SOURCE: Royal Energy Resources, Inc.

Royal Energy Resources, Inc.

October 06, 2016 17:45 ET

Royal Energy Resources Details Recent Transactions With Yorktown Partners Regarding Armstrong Energy

CHARLESTON, SC--(Marketwired - Oct 6, 2016) - Royal Energy Resources, Inc. (OTCBB: ROYE) ("Royal" or the "Company") announced today that on September 30, 2016 it entered into an equity exchange agreement (the "Exchange Agreement") with Rhino Resource Partners LP (OTCQB: RHNO) ("Rhino"), a majority owned subsidiary of Royal, Rhino Resource Partners Holdings, LLC ("Rhino Holdings"), an entity wholly-owned by certain investment partnerships managed by Yorktown Partners LLC ("Yorktown"), and Rhino GP LLC, the general partner of Rhino, wholly-owned and controlled by Royal.

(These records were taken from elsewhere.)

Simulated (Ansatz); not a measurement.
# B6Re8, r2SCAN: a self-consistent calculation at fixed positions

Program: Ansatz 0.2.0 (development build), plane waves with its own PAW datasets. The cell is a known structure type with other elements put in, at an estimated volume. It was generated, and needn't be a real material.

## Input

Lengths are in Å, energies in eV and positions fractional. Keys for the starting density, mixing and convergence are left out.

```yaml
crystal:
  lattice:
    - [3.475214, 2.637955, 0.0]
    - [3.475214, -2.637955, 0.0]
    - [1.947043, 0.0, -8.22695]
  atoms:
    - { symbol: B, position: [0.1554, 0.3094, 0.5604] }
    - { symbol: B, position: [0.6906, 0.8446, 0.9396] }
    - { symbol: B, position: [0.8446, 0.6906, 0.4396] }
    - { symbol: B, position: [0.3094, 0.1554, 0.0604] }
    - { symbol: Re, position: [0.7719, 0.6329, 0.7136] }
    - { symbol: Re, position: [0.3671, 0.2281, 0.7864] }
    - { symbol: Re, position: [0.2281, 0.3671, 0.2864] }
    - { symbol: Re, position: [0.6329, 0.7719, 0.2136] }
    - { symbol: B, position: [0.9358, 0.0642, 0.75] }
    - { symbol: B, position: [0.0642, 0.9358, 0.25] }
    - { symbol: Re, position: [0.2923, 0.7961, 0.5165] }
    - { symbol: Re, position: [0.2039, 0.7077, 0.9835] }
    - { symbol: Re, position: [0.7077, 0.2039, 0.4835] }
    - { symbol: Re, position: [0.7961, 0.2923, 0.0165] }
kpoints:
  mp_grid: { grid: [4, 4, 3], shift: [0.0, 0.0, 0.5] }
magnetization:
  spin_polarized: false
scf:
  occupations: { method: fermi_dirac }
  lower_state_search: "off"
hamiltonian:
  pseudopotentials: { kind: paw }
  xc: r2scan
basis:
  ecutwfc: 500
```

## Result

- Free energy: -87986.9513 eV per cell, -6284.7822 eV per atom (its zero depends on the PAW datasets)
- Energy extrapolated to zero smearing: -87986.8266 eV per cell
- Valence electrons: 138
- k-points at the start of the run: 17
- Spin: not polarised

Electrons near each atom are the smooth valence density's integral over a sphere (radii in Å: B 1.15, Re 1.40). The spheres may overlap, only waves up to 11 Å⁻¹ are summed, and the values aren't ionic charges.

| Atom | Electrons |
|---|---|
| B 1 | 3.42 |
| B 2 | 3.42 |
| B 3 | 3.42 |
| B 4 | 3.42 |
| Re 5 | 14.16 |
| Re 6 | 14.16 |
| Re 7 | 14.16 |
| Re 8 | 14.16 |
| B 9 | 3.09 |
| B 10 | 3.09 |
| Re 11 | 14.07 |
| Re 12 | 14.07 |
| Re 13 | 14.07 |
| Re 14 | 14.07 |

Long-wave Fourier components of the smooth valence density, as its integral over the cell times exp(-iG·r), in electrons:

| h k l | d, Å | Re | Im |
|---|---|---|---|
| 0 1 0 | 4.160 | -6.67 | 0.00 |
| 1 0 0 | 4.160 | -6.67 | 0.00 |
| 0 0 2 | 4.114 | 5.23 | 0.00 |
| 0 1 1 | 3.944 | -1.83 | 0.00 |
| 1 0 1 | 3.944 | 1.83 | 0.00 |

Investment partnerships managed by Yorktown own substantially all of the outstanding common stock of Armstrong Energy, Inc. ("Armstrong Energy"), a coal producing company with mines located in the Illinois Basin in western Kentucky. The Exchange Agreement contemplates that prior to closing Yorktown will contribute its shares of common stock of Armstrong Energy to Rhino Holdings. At the closing, Rhino Holdings will contribute those shares to Rhino in exchange for 10 million newly issued common units of Rhino. The Exchange Agreement also contemplates that Rhino GP, currently owned and controlled by Royal, will issue a 50% ownership interest of Rhino GP to Rhino Holdings in connection with the issuance of Rhino units for the common stock of Armstrong Energy. Closing of the Exchange Agreement is conditioned upon (i) the current bondholders of Armstrong Energy agreeing to restructure their bonds and (ii) Rhino refinancing its current revolving credit agreement with funds from an equity investment into Rhino to be arranged by Yorktown's affiliate, Rhino Holdings. The Exchange Agreement is also subject to other standard closing conditions and required approvals. The parties anticipate the transaction will be consummated on or before December 31, 2016.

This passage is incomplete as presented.